Dateline has a story on Japan's declining Anime industry and how it is fighting back -by producing porn.

Tonight’s Dateline on SBS has a story on Japan’s declining Anime industry and how it is fighting back -by producing porn.

In Japan, if it’s cute, it sells.

That’s why the anime industry, with its big-eyed heroes and heroines offering an intriguing mix of innocence and experience, is worth $2-billion a year.

But as Dateline’s Adrian Brown reports, the industry is facing three big threats: illegal downloading, which is hurting advertising sales; competition from Chinese and Korean animation companies; and the fact that anime’s traditional audience – Japanese children – is dwindling.

So to find new consumers, many companies are creating anime porn, just to survive.

But disturbingly, anime porn often depicts children in sexually explicit scenarios. There’s even RapeLay, an online game that lets players choose their victim’s age.

“I think it is damaging the [anime] market,” an owner of a studio that doesn’t produce porn tells Brown.

“It’s true that adult animations seem to be selling well,” says an industry analyst, “but they will also eventually face illegal downloading…so producing porn is only a short-term solution.”

Since it began in the mid sixties, anime has helped to define Japan as a cultural trend setter. But perhaps this iconic industry is facing its inevitable demise?

BIG MONKEY BUSINESS: Also on this episode of Dateline, a BBC Panorama story about the evils of palm oil, an ingredient found in scores of products including fish fingers, cosmetics and toiletries.

In the rainforests of Borneo, Panorama uncovers evidence of palm oil companies cutting down trees illegally and planting on protected land. This deforestation is contributing to global warming and destroying the habitat of man’s closest cousin, the critically endangered orang-utan.
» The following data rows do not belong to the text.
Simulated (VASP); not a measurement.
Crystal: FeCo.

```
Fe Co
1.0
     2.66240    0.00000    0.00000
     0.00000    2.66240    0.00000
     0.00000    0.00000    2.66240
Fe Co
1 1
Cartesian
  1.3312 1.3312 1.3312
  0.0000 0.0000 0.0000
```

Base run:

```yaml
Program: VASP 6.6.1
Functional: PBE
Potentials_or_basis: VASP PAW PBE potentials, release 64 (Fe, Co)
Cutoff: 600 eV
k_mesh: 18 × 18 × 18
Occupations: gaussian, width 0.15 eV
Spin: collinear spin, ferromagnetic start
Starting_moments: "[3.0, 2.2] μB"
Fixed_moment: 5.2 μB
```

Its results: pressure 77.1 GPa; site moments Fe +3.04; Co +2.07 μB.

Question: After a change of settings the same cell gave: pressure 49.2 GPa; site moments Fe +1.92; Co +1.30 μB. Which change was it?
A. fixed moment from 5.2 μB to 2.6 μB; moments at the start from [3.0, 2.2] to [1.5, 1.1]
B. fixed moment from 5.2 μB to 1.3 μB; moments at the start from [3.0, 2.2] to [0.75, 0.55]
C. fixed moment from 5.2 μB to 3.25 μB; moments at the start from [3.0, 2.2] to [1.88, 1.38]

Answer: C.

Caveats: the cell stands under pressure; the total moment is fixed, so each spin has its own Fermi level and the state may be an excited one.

It airs at 8:30pm tonight.

4 Responses

  1. Quite a number of anime hentai (porn) films have been banned or censored locally for their depiction of minors in sexually explicit situations, however, some have managed to slide under the guidelines due to the fact that the conceptual impact of an animated film is not the same as that of a real-life one (hence why explicit animated sex is permitted under R18+ or even MA15+ guidelines as was the case with ‘Waltz with Bashir’, whereas a live action equivalent would be rated X18+ or face the ban altogether).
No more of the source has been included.